Reviews and updates from Amber Foxx, author of the Mae Martin Psychic Mystery Series

 

 

A Comic Classic: Lucky Jim

Lucky Jim - Kingsley Amis, Keith Gessen

I wish I could hide behind some papers at a faculty assembly and make my Martian Invader face, or close the door to my office after some event of special academic absurdity and leap about in an ape imitation as private commentary. Lucky Jim is dangerous reading for an underpaid college lecturer. His ways of coping with such a position could get a person in trouble, if anyone opened the door or looked. I’ll have to recommend reading about his creative behaviors, not doing them. Laughing out loud is stress relief enough. When Jim copes unwisely, by drinking, his blunders are as funny as his faces, and the description of a hangover early in the book is somehow one of the most guffaw-inducing paragraphs I’ve ever read. The book is sixty years old and the only thing dated about it is the smoking. Colleges haven’t changed that much and human nature, not at all.

            The art of humor isn’t easy, and it takes mastery of language and characterization to do it well. Amis describes people and their eccentricities with relentless accuracy, seen through Jim Dixon’s occasionally fogged up glasses. Even the people Jim likes come across as vividly in their flaws as in their virtues. The girl he falls in love with is not a paragon, but the reader can see their compatibility and root for them to succeed as a couple. Their relationship, like the whole book, is a triumph of mischief and the urge for liberation, over conformity to the things other people expect of us.
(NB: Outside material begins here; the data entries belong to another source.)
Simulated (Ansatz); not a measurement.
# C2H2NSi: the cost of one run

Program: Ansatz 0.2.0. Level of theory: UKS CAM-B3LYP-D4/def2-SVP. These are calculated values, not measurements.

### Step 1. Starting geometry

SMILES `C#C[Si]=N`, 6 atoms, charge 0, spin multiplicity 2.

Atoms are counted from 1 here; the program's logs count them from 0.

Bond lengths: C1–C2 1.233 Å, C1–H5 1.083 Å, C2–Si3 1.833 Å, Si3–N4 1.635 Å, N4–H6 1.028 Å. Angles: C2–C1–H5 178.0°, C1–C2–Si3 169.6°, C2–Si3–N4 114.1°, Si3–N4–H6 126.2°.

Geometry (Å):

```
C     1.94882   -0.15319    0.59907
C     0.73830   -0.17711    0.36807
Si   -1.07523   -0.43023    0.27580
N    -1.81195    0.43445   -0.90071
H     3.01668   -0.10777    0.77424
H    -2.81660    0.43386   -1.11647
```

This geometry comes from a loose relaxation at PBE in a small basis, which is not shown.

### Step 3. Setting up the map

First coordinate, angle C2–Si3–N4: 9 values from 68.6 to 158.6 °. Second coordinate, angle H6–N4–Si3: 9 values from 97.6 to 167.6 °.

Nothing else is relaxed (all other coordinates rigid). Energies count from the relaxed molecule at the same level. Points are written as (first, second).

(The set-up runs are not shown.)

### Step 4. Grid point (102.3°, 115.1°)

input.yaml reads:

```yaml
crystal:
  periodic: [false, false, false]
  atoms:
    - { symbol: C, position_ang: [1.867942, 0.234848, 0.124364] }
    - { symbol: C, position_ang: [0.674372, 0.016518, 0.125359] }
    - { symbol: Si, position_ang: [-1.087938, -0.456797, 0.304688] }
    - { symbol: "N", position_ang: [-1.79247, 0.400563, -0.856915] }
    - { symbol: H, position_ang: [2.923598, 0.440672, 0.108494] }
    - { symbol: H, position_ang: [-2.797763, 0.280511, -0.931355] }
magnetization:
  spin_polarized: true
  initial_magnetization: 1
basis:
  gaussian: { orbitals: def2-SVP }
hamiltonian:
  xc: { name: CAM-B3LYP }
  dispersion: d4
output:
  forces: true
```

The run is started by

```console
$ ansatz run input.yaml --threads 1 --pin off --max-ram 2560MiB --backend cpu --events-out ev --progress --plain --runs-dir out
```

            This novel is also a compassionate and hilarious exploration of the very nature of frustration. The annoying over-achieving student, the professor whose every word and mannerism drive Jim crazy, a slow bus and everything that delays it when punctuality is matter of unbearable romantic importance, are conveyed with comic perfection. This being a comedy, of course the seemingly worst possible outcomes in Jim’s professional life and even his most egregious mistakes turn out to be for best, but the suspense as to how he’ll get out of his difficulties doesn’t let up until the end.

            Lucky you, if you discover Lucky Jim.